That aside, it provides a pretty big slice of the game’s opening. After your mother passes away, you and your brother inherit her store. He stays at home while you head off in a caravan, negotiating with others for items to stock when you return. And there’s conversations to be had everywhere.

Trying to match the symbols (which represent different communication styles) from your cards to your conversation partner’s sounds simple, but complicating factors pile up quickly. People from outside your hometown just don’t use the same rhetorical devices, and while you can pick up new cards for your deck based on those experiences, it’ll mean getting rid of something else in an act of social chameleonship.
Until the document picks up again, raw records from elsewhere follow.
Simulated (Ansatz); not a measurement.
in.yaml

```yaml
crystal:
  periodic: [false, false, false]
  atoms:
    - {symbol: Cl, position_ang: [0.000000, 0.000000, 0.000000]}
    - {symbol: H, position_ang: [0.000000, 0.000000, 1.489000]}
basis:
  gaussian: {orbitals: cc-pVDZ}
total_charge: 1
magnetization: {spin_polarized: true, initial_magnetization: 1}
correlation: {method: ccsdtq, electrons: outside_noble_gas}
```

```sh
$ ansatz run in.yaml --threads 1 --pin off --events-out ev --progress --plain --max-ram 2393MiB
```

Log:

On top of balancing the symbols in your deck, you get the opportunity to add cards with other effects, positive and negative, which have neat representations of the complexities of communication and suggest things about the people they’re attached to. Your brother, for example, uses “accommodate,” which copies the previous card’s symbols, but stay on the road for too long and you’ll pick up “fatigue” which can’t be matched with anything.

In some discussions, you or the person you’re speaking to just don’t have the right cards, and that’s okay. It makes it feel great when you do, like a proper conversation with someone you just click with immediately. That’s also helped along by the variety of excellent characters; miss out on one chat and there’ll be another one just as interesting right around the corner.

The demo is available as part of developers Echodog Games’ crowdfunding campaign over on Indiegogo. They’re looking for about £40,000 to expand the game, though they say it’ll be coming out regardless of whether they hit the goal (and Indiegogo’s flexible funding means they’ll keep whatever they receive whether or not they raise the full amount).

The full version of Signs Of The Sojourner is scheduled to release in February of next year on Steam and itch.io.